Finding Critical Path of Combinational Logic

digital-logicsynthesisverilog

I have a combinational circuit and I would like to find its critical path in design compiler. Essentially, I want to find out by how much the combinational logic will reduce the maximum clock frequency of the larger sequential design.
For this purpose, I have added registers along the input of the combinational circuit (a simple multiplier in this case) which are clocked on the rising edge of a clock as advised in How to find the critical path delay of a big combinational block. I then run create_clock clk -period 5 -name clk and report_qor in DC, but I'm getting a Critical Path Length of 0.00 ns. This looks odd. If I move the multiplier directly to the test module, I get a more reasonable-looking Critical Path Length of 4.88 ns however.

module my_multiplier(
    output reg [31:0] out,
    input      [15:0] in1, in2,
    input             enable
);

always @(*) begin
   if (enable) begin
         out = in1 * in2;
   end
end

endmodule

I've created a separate module to instantiate the multiplier circuit and also clock the inputs to the multiplier:

module Test_multiplier_Tcrit(
    output  [31:0] out,
    input   [15:0] in1, in2,
    input          clk, enable
);

reg  [15:0] in1_reg, in2_reg;

my_multiplier my_multiplier(.out(out), .in1(in1_reg), .in2(in2_reg), .enable(enable)); 

always @(posedge clk) begin
   in1_reg <= in1; 
   in2_reg <= in2;
end

endmodule

Best Answer

Try putting a register on the output as well. Generally the timing analysis is done register-to-register, so without an output register it may not be able to give you a good answer.

Related Solutions

Electronic – LUT vs. hard IP based multipliers on Spartan-3 FPGA for constant coefficient multiplication

According to the datasheet the hard multiplier takes between 4 and 5 ns to propogate from inputs to outputs in combinational mode. You'll lose a few more 100s of ps getting to and from the multiplier to the rest of your logic. If that's fast enough, then just make use of it.

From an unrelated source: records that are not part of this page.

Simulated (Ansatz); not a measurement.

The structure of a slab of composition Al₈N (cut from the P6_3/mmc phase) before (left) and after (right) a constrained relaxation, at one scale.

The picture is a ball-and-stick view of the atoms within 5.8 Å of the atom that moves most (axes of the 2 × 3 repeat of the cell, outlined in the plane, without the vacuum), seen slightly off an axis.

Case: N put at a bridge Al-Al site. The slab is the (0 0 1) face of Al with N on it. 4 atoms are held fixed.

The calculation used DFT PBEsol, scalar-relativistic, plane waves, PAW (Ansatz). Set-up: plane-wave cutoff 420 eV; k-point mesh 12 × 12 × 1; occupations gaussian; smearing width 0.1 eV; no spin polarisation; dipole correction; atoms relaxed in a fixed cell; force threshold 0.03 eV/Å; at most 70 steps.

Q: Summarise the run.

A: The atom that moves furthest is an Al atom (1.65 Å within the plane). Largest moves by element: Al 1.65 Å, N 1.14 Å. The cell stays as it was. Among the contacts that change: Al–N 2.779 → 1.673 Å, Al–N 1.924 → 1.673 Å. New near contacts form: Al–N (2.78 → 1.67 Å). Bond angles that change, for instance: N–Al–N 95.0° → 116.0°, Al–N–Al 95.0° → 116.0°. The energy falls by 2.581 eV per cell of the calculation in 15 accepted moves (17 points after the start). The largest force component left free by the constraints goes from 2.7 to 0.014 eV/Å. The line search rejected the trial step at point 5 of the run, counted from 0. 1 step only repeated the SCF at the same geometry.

If not, build your LUT-based multiplier by just writing some code with the * operator in it, synthesise it, place and route, and see if that's fast enough. You may needs an attribute to force it to not use the hard multipliers (see the MULT_STYLE attribute in the XST manual). You could even try just forcing a single LUT-based (non-constant) multiplier with that constraint and see what the result is - that's a very quick test.

Only if those fail should you go down the route of hand-building a LUT-based structure - and even then only if you've looked at the output of the synthesiser and are pretty sure you can beat it for some reason. The synthesisers have been tuned to work out constant coefficient multipliers very well in my experience - I doubt coregen will gain much.

Wet finger estimate: A LUT delay is ~0.7ns. Assuming routing delays are of a similar magnitude, you can afford a chain of only 3-4 LUTs in the delay of the hard multiplier. It seems unlikely to me that you'll achieve what you need in that depth of logic.

Electronic – Verilog asynchronous reads of regs – and design question

Your code simulates two multiplexers. These are actually asynchronous components. The fact that Verilog requires data1_temp and data2_temp to be declared as reg's is a quirk of Verilog syntax and your choice of coding style, and doesn't mean these signals would be the outputs of storage elements in a physical implementation.

If you want to capture these values in actual registers, you need to add those explicitly:

reg [7:0] data1, data2;
always @(posedge someclock) begin
    data1 <= data1_tmp;
    data2 <= data2_tmp;
end

But I would like to know what this mini register file would be made of in hardware. Particularly, the 4x8 bit array consisting of k0,k1,k2,k3.

You haven't shown how these variables are assigned, so it's not possible to say how they are implemented. As your code showed, just declaring them as reg doesn't guarantee they are implemented with actual storage elements. If you assign them inside a block that begins always @(posedge clk) then very likely they are flip-flops, but there are ways you could code them that would make them synthesize differently.

I thought when it came to registers and arrays like this, you need a clock to read out data, like RAM?

You need a clock to update a (physical) register. You can read it out at any time. For example:

wire [8:0] sum;
assign sum = k0 + k1;

is perfectly valid code. sum will change whenever any of its inputs changes. If k0 and k1 are the outputs of flip-flops, their values will only change when there is a clock edge.

For another example, you could equally well describe your multiplexers with code like this:

reg [7:0] k0, k1, k2, k3;
wire [7:0] data1_tmp;
reg [1:0] reg1;
// k<n> and reg1 are assigned elsewhere.
assign data1_tmp = (reg1 == 0) ? k0 :
                   (reg1 == 1) ? k1 :
                   (reg1 == 2) ? k2 : k3;

how do I read from this tag_array and do the comparison all within the same clock cycle?

Let me repeat a key point for emphasis: You need to use a clock to assign a new value to a register (an actual hardware register or group of flip-flops). It's output is available at any time.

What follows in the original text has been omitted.